02/03/2021 My bad. Just noticed this in the documentation. "and copy the compiled binary onto all of the EC2 instances, under the same path." But still trying to figure out why gmake check fails.

Once installed, if I set GASNET_SPAWNFN=L, gmake check gives the following output:

.
.
.
Hello, world! (from locale 0 of 4)
Hello, world! (from locale 3 of 4)
Hello, world! (from locale 2 of 4)
Hello, world! (from locale 1 of 4)
GASNET: Exiting after AMUDP_SPMDExit(0)...
gmake: *** [Makefile:209: check] Error 20

If I set GASNET_SPAWNFN=S, gmake check never returns. gmake check --debug=v gives the following output:

.
.
.
updating makefiles....
Updating goal targets....
Considering target file 'all'.
 File 'all' does not exist.
  Considering target file 'FORCE'.
   File 'FORCE' does not exist.
   Finished prerequisites of target file 'FORCE'.
  Must remake target 'FORCE'.
  Successfully remade target file 'FORCE'.
 Finished prerequisites of target file 'all'.
Must remake target 'all'.
Successfully remade target file 'all'.
    Successfully remade target file '/tmp/chpl-centos-11886.deleteme/hello6-taskpar-dist.tmp'.
   Finished prerequisites of target file 'all'.
  Must remake target 'all'.
  Successfully remade target file 'all'.
 Finished prerequisites of target file 'default'.
Must remake target 'default'.
Successfully remade target file 'default'.
gmake: *** [Makefile:209: check] Error 1

If I compile examples/hello6-taskpar-dist.chpl on the shared NFS file system (hpl -o hello6 $CHPL_HOME/examples/hello6-taskpar-dist.chpl) and run ./hello6 -nl 12, it returns:

.
.
.
Hello, world! (from locale 0 of 12 named ip-10-xxx-yy-311.evoforge.org)
Hello, world! (from locale 7 of 12 named ip-10-xxx-yy-348.evoforge.org)
Hello, world! (from locale 10 of 12 named ip-10-xxx-yy-362.evoforge.org)
Hello, world! (from locale 9 of 12 named ip-10-xxx-yy-322.evoforge.org)
Hello, world! (from locale 8 of 12 named ip-10-xxx-yy-316.evoforge.org)
Hello, world! (from locale 6 of 12 named ip-10-xxx-yy-331.evoforge.org)
Hello, world! (from locale 1 of 12 named ip-10-xxx-yy-335.evoforge.org)
Hello, world! (from locale 3 of 12 named ip-10-xxx-yy-353.evoforge.org)
Hello, world! (from locale 5 of 12 named ip-10-xxx-yy-317.evoforge.org)
Hello, world! (from locale 11 of 12 named ip-10-xxx-yy-358.evoforge.org)
Hello, world! (from locale 4 of 12 named ip-10-xxx-yy-364.evoforge.org)
Hello, world! (from locale 2 of 12 named ip-10-xxx-yy-344.evoforge.org)
GASNET: Exiting after AMUDP_SPMDExit(0)...

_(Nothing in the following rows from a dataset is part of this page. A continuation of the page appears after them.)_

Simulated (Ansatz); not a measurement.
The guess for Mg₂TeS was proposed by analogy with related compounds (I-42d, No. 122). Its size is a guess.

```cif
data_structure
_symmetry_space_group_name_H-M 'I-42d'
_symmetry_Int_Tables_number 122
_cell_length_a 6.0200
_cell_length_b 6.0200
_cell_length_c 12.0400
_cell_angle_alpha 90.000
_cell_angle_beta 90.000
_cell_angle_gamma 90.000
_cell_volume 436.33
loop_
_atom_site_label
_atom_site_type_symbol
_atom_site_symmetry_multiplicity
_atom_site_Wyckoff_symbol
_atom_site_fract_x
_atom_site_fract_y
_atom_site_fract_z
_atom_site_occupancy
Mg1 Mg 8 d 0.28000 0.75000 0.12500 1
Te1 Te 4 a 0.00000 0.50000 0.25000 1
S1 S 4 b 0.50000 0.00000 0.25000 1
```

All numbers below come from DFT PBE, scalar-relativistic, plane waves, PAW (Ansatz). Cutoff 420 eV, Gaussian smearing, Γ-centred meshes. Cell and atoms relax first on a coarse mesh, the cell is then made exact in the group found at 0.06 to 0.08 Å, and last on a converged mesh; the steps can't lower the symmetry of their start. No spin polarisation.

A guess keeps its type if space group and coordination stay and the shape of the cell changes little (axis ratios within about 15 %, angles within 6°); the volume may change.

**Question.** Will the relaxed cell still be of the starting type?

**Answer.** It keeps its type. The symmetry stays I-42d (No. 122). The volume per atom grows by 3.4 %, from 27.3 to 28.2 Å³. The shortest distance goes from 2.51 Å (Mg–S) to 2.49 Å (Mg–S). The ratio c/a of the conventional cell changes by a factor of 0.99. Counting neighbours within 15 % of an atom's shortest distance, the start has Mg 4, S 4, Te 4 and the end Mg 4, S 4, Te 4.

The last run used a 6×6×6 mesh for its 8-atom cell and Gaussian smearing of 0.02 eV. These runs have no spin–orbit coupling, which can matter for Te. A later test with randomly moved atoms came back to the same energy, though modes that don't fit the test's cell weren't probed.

(ip numbers obfuscated by me)

This seems correct.

But if I run compile and run ./hello6 -nl 12 -v in a local home directory it hangs here:

.
.
.
bash: line 0: cd: /home/centos/chapel: No such file or directory
env: /home/centos/chapel/hello6_real: No such file or directory
env: /home/centos/chapel/hello6_real: No such file or directory
GASNET: slave connecting to 10.xxx.yy.311:43233
ENV parameter: GASNET_LINEBUFFERSZ = 1024                       (default)
GASNET: slave using IP 10.xxx.yy.311

Here is the output from printchplenv:

$ util/printchplenv
machine info: Linux ip-10-xxx-xx-311.evoforge.org 3.10.0-1160.11.1.el7.x86_64 #1 SMP Fri Dec 18 16:34:56 UTC 2020 x86_64
CHPL_HOME: /nfs/software/chapel-1.23.0 *
script location: /nfs/software/chapel-1.23.0/util/chplenv
CHPL_TARGET_PLATFORM: linux64
CHPL_TARGET_COMPILER: gnu
CHPL_TARGET_ARCH: x86_64
CHPL_TARGET_CPU: unknown
CHPL_LOCALE_MODEL: flat
CHPL_COMM: gasnet *
  CHPL_COMM_SUBSTRATE: udp
  CHPL_GASNET_SEGMENT: everything
CHPL_TASKS: qthreads
CHPL_LAUNCHER: amudprun
CHPL_TIMERS: generic
CHPL_UNWIND: none
CHPL_MEM: jemalloc
CHPL_ATOMICS: cstdlib
  CHPL_NETWORK_ATOMICS: none
CHPL_GMP: gmp
CHPL_HWLOC: hwloc
CHPL_REGEXP: re2
CHPL_LLVM: none
CHPL_AUX_FILESYS: none

Please let me know if I can provide any additional information. Thanks for the help.

02/03/2021 Here is some additional information. This is the final build procedure I followed.

Installed the listed prerequisites for CentOS 7. Versions are listed. Did not install llvm, as it did not list that as a prerequisite.

chapel - 1.23.0
gcc - 8.3.1 20190311
m4 - (GNU M4) 1.4.16
perl - v5.16.3
python - 2.7.5
bash - GNU bash, version 4.2.46(2)
gmake - GNU Make 4.2.1
gawk - GNU Awk 4.0.2

Added the following lines to the .bashrc on each node (IP addresses are obfuscated):

export CHPL_HOME=/nfs/software/chapel-1.23.0
source /nfs/software/chapel-1.23.0/util/setchplenv.bash
export CHPL_COMM=gasnet
export GASNET_SPAWNFN=S
export GASNET_SSH_SERVERS="10.xxx.yy.311 10.xxx.yy.316 10.xxx.yy.317 10.xxx.yy.322 10.xxx.yy.331 10.xxx.yy.335 10.xxx.yy.344 10.xxx.yy.348 10.xxx.yy.353 10.xxx.yy.358 10.xxx.yy.362 10.xxx.yy.364"

Enable password-less ssh between nodes by generating RSA key pairs on each node (ssh-keygen -t rsa). Copied public key generated on all nodes into the .ssh/authorized_keys file on every node.

Then built it. The first time it complained that I should use gmake instead of make.

cd chapel-1.23.0
gmake
gmake check

Again, thanks in advance for your help.


Solution

  • By default, make check assumes $HOME is shared across nodes, which is the case on most HPC systems. During the test, it creates a temporary directory as a destination for the compiled test program: $HOME/.chpl. Because your home directory is not NFS-mounted, the make check fails.

    You can override the temporary directory used for make check by setting CHPL_CHECK_INSTALL_DIR. If you point that environment variable to an NFS-mounted path, make check should work.